The site’s most obvious drawback is, of course, its best feature: the ability of almost anyone to edit almost any article. Trolls, PR people and sock puppets abound. You can never, ever absolutely rely on the accuracy or neutrality — a core principle — of an article at any given moment. Inaccuracies, some deliberate, are usually fixed quickly. Sometimes they aren’t, however, and several high-profile cases of sustained inaccuracy have pointed to what looks to many (including me) like an nearly unsolvable problem: even if I, as the subject of an article, know that something is wrong, I can’t fix it without some kind of outside documentation (such as a news article) “proving” that what I know is right. The site’s rules, aimed at reinforcing a “neutral point of view,” make perfect sense in principle, but can lead to real problems for individuals.

The Wikimedia Foundation operates other ventures, including the Wikimedia Commons, a collection of (as of this week) more than 30 million media files that anyone can use. Probably the most important new initiative is Wikidata, an astoundingly useful linked database from a host of different sources of publicly available data. This is worth a separate column in its own right; watch this space.

For all their amazing qualities, Wikipedia and the foundation have more than a few problems. The finances appear to be in relatively good shape, but the foundation has been shaken by internal changes and dissension, and the legions of volunteers who make Wikipedia what is is are in what looks like a constant state of angst. Little of this has reached the wider public, but arecent blog post on “The Wikipedian,” a site that obsessively keeps track of what’s happening inside the project and the foundation, suggests the latest turmoil — with major leadership changes — is more than the usual stuff in any organization of this kind.
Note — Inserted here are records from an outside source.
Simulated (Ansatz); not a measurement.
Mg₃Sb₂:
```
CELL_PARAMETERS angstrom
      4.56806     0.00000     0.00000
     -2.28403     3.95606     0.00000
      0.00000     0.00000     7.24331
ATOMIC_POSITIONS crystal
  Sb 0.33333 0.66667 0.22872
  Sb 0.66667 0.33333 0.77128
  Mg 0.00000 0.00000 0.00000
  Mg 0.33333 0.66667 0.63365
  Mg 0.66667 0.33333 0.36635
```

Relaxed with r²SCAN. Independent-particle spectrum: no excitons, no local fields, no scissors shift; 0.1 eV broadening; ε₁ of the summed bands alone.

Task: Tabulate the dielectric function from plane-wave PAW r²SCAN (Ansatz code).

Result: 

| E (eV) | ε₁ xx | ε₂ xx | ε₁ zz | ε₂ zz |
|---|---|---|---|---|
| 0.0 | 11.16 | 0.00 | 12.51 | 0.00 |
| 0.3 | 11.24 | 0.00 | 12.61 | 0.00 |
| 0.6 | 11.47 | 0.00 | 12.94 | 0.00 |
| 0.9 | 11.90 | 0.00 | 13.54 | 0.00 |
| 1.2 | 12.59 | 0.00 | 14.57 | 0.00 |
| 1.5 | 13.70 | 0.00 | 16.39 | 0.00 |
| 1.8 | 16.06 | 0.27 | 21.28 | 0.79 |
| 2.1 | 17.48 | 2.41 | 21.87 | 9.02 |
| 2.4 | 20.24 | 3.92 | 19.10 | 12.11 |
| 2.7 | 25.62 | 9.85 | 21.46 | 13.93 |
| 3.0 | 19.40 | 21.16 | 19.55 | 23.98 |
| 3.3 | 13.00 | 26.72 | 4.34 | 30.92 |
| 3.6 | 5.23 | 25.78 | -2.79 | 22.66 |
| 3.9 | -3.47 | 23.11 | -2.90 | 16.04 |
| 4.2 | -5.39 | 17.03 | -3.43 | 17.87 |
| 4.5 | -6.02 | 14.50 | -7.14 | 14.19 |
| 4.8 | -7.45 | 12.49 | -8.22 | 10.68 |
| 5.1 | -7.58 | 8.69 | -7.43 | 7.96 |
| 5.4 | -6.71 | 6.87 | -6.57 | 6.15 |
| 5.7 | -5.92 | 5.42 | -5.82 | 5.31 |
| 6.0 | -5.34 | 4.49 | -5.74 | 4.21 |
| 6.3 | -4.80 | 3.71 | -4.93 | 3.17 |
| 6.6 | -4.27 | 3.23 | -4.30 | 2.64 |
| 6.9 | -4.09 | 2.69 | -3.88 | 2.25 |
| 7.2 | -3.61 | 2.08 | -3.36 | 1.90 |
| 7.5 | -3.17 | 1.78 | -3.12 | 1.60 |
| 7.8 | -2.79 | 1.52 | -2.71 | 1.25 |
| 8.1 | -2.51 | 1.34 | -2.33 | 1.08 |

Andrew Lih, a professor at American University in Washington and author of what I consider the best book on Wikipedia (disclosure: he’s also a friend), tells me he hasn’t “seen this kind of (internal) tension in a long time.” “The overall health of Wikipedia is still strong,” he says, but the project and its parent are at what he calls a “pivotal point” in their evolution.

Among the pivots Wikipedia has to navigate is the shift from desktop to mobile computing. Wikipedia has a great mobile web version, for looking things up and browsing. But the mobile site’s editing mode is crude and the opposite of user-friendly, which strikes me as a major drawback since community editing is part of the point. The rise of video has also left Wikipedians somewhat uncertain; thanks largely to Hollywood’s insistence on locking down everything it can, open video formats remain somewhat stalled.

One of the longstanding issues, meanwhile, has been a lack of diversity in the community, especially among editors. The foundation has made this a priority, as it should.

For all the problems, the promise — and achievements — remain awesome. I find it difficult today to imagine a web without Wikipedia. The criticism, often justified, has led to improvements in the service and to competition from traditional and new entrants in the research arenas. But many places, Andrew Lih notes, Wikipedia is the only encyclopedia in a local language. On a recent trip to Armenia, for example, I discovered a vibrant Wikimedia community, which is working hard, with an explicit endorsement from senior public officials, to expand the localized Wikipedia.

But those of us who just use Wikipedia should do more than donate money. By a key measure, participation on the site has flattened. The community is in what Andrew Lih calls a “steady state,” but that’s not enough.

More people should become editors, and encourage others to do the same. I require students in a media-literacy course I teach to edit an article and participate in the online conversation (every article has a Talk page) about it. I ask that they pick a topic they know a lot about already — when they’re at a loss for what that might be, I usually suggest they add or fix something in the article about their home town — and that they understand the rules before they start editing. The exercise is illuminating, for them and for me.

About a decade ago, I was giving a talk about journalism at a midwestern university, and mentioned Wikipedia. This was still in the relatively early days of the project, remember. A professor jumped to his feet and, almost shouting, denounced Wikipedia as a pox on scholarship, and went on a sustained rant about a specific article that had, he said, a glaring error.

I asked him, “Did you fix it?”

I took a lot of pictures in Japan last month, but my camera stayed in my pocket when we visited the atomic bomb sites and museums in Hiroshima and Nagasaki. These monuments to the use of nuclear weapons against human beings–so far the only such use, may it remain so–are firmly in my memory, and will always be there as long as my mind is working.


A suggestion for the New York Times: Stop using anonymous sources except in the most rare of circumstances. If you can’t bring yourself to doing that, the next time you get burned by these people, burn them back.

The promiscuous use — make that abuse — of unnamed sources by our top news organizations is an ongoing, sick joke in journalism circles, and I believe one of the key reasons that journalism audiences have less and less trust of the craft. The Times is the most notable offender, because it’s the supposed Newspaper of Record.

Despite a history of promising to reform its ways, and despite the staggering damage that lying anonymous sources do its reputation, the Times is shameless and incorrigible in giving them a platform to deceive us. So why should we be surprised when they apparently did it again, in a story that ran last Sunday. I say “apparently” because, as usual, we have to trust the Times is telling the truth about the latest internal scandal where anonymous sources played a key role.

Let’s assume the top editors told the truth about this situation to Margaret Sullivan, the organization’s public editor. Her scathing critique of the latest Times scandal, which she headlined, “Systemic Change Needed After Faulty Times Article,” catalogued series of errors and failings.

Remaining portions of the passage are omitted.